My problem is to find a way to add some time-dependent value to wall atoms’ velocity while their temperature is controlled by another fix such as fix nvt or temp/berendsen+fix nve.
In fact I want to have an oscillating heat source wall.
I tried “velocity set” command with “sum yes” keyword but the error message says that you can not add a time-dependent value. On the other hand I can not use “fix move” command because I want to control the temperature with another appropriate fix command.
My problem is to find a way to add some time-dependent value to wall atoms'
velocity while their temperature is controlled by another fix such as fix
nvt or temp/berendsen+fix nve.
In fact I want to have an oscillating heat source wall.
I tried "velocity set" command with "sum yes" keyword but the error message
says that you can not add a time-dependent value. On the other hand I can
not use "fix move" command because I want to control the temperature with
another appropriate fix command.
what frequency and amplitude of oscillation of the wall are we talking
about here?
Thanks for your response.
I did not get your purpose of asking this question.
Though, this is variable. You suppose a period of 2 ps and an
amplitude of 2 angstroms
Thanks for your response.
I did not get your purpose of asking this question.
Though, this is variable. You suppose a period of 2 ps and an
amplitude of 2 angstroms
the purpose of that question is to identify the time scales of the
thermalization and the wall motion. if they differ sufficiently, there
is no need to control both.
with a 2ps period with a 2 angstrom oscillation, for example, it seems
to me, that the energy asserted by the wall motion itself will
dominate, so requiring that the wall is thermostatted as well, would
not really make that much of a difference. you can simply quantify
this by setting up a simulation of a immobile, but thermostatted wall
with an equilibrated medium next to it, but then running the wall
adjacent medium with fix nve and observe the energy transferred and
compare that result to the same setup with a wall that is controlled
by fix move.
i am also wondering what kind of process this is modeling. after all,
a 500GHz vibration corresponds to lower infrared and the average
velocity of the wall approaches the speed of sound in dense media.

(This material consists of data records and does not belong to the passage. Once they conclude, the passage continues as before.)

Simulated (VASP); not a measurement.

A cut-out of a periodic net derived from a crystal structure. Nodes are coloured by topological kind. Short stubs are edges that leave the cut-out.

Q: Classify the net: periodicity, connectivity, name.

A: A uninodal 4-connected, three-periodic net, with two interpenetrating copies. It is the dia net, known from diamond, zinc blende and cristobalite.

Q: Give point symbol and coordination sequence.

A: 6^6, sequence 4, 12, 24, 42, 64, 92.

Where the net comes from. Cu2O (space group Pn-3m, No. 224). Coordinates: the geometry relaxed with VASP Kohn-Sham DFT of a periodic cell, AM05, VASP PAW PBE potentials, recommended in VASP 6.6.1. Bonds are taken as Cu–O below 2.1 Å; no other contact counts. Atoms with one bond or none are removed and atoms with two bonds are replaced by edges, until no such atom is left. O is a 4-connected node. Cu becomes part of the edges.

More generally, you can define a wall consisting
of atoms which move in a prescribed oscillating
manner via fix move. But make those atoms
be type A atoms which are “invisible” to the fluid.
Then define harmonic bonds between one type B atom
and one type A atom with bond-length 0.0.
B atoms do influence the fluid.
And you can thermostat the B atoms, e.g. via
fix langevin. The bond strength K will determine
how far the mobile B atoms move from
their associated A sites.